May 5th, 2011

Guy Carpenter Publishes Third Installment of “Succeeding Under Solvency II” Guide for Re/Insurers

Posted at 1:00 AM ET

Guy Carpenter & Company announced the publication of Succeeding Under Solvency II - Special Considerations for Reinsurers and Counterparty Risk, the third report in the firm’s series on Solvency II preparedness developed for re/insurers operating in or covering risks in Europe. The first two reports addressed re/insurance industry requirements and key issues under Pillars I, II and III.

The new report examines:

Potential risks to cedents arising from Solvency II, including:

  • How the regulatory burden of the supervisory authorities to implement and maintain Solvency II likely will affect policyholders and cedents.
  • How the different approaches to assessing capital requirements under Solvency II by large, rated reinsurance groups, smaller, unrated reinsurers and niche reinsurers might impact each other as well as the overall marketplace.
  • Why reinsurers and cedents are likely to experience more intense and volatile underwriting cycles as capital is more closely calibrated to risk.

Positive developments for cedents under Solvency II, including:

  • Why transitional periods introduced in the Omnibus II Directive should limit market disruption.
  • Why greater transparency and convergence in reporting is expected among Solvency II and equivalent regimes.
  • Why a stronger, deeper insurance linked securities (ILS) market may emerge as Solvency II goes into effect.
  • Why the overall health of the global reinsurance market should improve.
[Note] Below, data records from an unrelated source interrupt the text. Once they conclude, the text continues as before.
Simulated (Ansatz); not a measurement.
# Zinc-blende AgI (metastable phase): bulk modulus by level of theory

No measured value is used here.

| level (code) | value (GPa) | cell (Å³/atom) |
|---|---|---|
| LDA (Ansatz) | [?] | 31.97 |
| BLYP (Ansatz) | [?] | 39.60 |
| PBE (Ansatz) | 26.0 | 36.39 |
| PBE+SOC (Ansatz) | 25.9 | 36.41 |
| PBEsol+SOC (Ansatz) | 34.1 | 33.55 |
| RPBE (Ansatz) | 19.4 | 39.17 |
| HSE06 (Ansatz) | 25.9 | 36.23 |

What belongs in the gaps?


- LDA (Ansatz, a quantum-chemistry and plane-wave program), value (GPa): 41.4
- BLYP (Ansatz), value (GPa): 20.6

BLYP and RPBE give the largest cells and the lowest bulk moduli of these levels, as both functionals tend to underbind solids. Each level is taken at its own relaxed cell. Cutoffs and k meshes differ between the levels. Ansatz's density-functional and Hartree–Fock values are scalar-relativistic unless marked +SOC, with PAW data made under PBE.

Strategies for managing counterparty default and credit risks

Peter Stubbings, Managing Director, stated, “Solvency II is an ambitious undertaking, with the ultimate goal of making the global insurance industry more transparent and robust. As to be expected of initiatives of this scale, the new regulatory program has met its share of resistance and criticism, resulting in a gradual dilution of requirements and lengthening of deadlines to soften the impact. Nevertheless, the most prudent companies are well underway in their preparations for the official January 2013 implementation date of the new regime.”

David Flandro, Global Head of Business Intelligence, added, “We anticipate that the rules under Solvency II will undergo further changes before becoming law and that the overall tenor of these changes will be dilutive. However, there is no avoiding the fact that the way in which risk is viewed and managed in the European marketplace will change fundamentally under Solvency II, with important implications for any reinsurer or cedent with ties to this market.”